The Civil Wars Between Caesar And Pompey

The condition of Rome when Caesar returned, crowned with glory,

from his Gallic campaign, in which he had displayed the most consummate

ability, was miserable enough. The constitution had been assailed by all

the leading chieftains, and even Cicero could only give vent to his

despair and indignation in impotent lamentations. The cause of liberty was

already lost. Caesar had obtained the province of Gaul for ten years,

gainst all former precedent, and Pompey had obtained the extension of his

imperium for five additional years. Both these generals thus had armies

and an independent command for a period which might be called

indefinite--that is, as long as they could maintain their authority in a

period of anarchy. Rome was disgraced by tumults and assassinations;

worthless people secured the highest offices, and were the tools of the

two great generals, who divided between them the empire of the world. All

family ties between these two generals were destroyed by the death of

Julia. The feud between Clodius and Milo, the one a candidate for the

praetorship, and the other for the consulship, was most disgraceful, in the

course of which Clodius was slain. Each wanted an office as the means of

defraying enormous debts. Pompey, called upon by the Senate to relieve the

State from anarchy, was made sole consul--another unprecedented thing. The

trial of Milo showed that Pompey was the absolute master at Rome, and it

was his study to maintain his position against Caesar.

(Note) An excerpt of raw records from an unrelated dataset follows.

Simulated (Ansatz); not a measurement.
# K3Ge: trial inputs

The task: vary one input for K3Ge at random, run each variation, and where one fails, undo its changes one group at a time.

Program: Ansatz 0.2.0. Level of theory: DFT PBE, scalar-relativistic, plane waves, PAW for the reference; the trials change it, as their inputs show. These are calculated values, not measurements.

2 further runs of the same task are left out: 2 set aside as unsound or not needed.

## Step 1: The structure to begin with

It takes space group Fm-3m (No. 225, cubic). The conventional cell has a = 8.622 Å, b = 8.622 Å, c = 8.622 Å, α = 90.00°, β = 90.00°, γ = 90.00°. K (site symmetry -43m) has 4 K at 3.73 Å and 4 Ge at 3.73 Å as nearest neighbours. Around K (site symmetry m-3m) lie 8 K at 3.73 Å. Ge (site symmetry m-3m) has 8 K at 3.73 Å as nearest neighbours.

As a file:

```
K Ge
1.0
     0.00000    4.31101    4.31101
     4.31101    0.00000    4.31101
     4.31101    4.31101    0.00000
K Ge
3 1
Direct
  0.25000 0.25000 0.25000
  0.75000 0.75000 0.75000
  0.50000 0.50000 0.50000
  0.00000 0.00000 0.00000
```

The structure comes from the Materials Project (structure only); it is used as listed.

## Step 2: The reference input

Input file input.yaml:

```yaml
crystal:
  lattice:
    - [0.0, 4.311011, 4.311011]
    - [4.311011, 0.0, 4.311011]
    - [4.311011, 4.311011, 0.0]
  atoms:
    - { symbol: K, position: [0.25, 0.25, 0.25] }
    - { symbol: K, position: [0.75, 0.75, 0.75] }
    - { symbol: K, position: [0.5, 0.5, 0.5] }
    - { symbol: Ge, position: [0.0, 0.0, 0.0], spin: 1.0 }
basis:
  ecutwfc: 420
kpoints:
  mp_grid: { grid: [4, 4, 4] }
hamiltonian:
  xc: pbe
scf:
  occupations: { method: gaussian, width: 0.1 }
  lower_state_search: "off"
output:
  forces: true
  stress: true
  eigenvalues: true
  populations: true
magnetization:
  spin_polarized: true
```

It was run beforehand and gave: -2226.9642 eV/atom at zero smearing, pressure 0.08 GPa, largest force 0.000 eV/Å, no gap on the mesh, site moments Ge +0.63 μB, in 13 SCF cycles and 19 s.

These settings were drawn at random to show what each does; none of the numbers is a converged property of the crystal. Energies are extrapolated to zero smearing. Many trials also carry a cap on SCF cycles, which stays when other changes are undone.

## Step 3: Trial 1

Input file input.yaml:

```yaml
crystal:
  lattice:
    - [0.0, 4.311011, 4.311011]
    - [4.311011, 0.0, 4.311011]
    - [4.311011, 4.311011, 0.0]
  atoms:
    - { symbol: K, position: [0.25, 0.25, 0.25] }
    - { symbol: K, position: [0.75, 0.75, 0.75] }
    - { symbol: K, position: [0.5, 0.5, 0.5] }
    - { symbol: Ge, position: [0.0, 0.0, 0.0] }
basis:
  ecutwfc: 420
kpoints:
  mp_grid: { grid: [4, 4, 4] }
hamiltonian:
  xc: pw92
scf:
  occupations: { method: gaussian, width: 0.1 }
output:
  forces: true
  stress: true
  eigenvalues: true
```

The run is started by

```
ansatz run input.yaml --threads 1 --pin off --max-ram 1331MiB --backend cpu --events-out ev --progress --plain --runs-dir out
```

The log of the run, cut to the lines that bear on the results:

It was plain that the world could not have two absolute masters,

for both Pompey and Caesar aspired to universal sovereignty. One must

succumb to the other--be either anvil or hammer. Neither would have been

safe without their unities and their armed followers. And if both were

destroyed, the State would still be convulsed with factions. All true

constitutional liberty was at an end, for both generals and demagogues

could get such laws passed as they pleased, with sufficient money to bribe

those who controlled the elections. It was a time of universal corruption

and venality. Money was the mainspring of society. Public virtue had

passed away,--all elevated sentiment,--all patriotism,--all self-sacrifice.

The people cared but little who ruled, if they were supplied with corn and

wine at nominal prices. Patrician nobles had become demagogues, and

demagogues had power in proportion to their ability or inclination to

please the people. Cicero despaired of the State, and devoted himself to

literature. There yet remained the aristocratic party, which had wealth

and prestige and power, and the popular party, which aimed to take these

privileges away, but which was ruled by demagogues more unprincipled than

the old nobility. Pompey represented the one, and Caesar the other, though

both were nobles.

Both these generals had rendered great services. Pompey had subdued the

East, and Caesar the West. Pompey had more prestige, Caesar more genius.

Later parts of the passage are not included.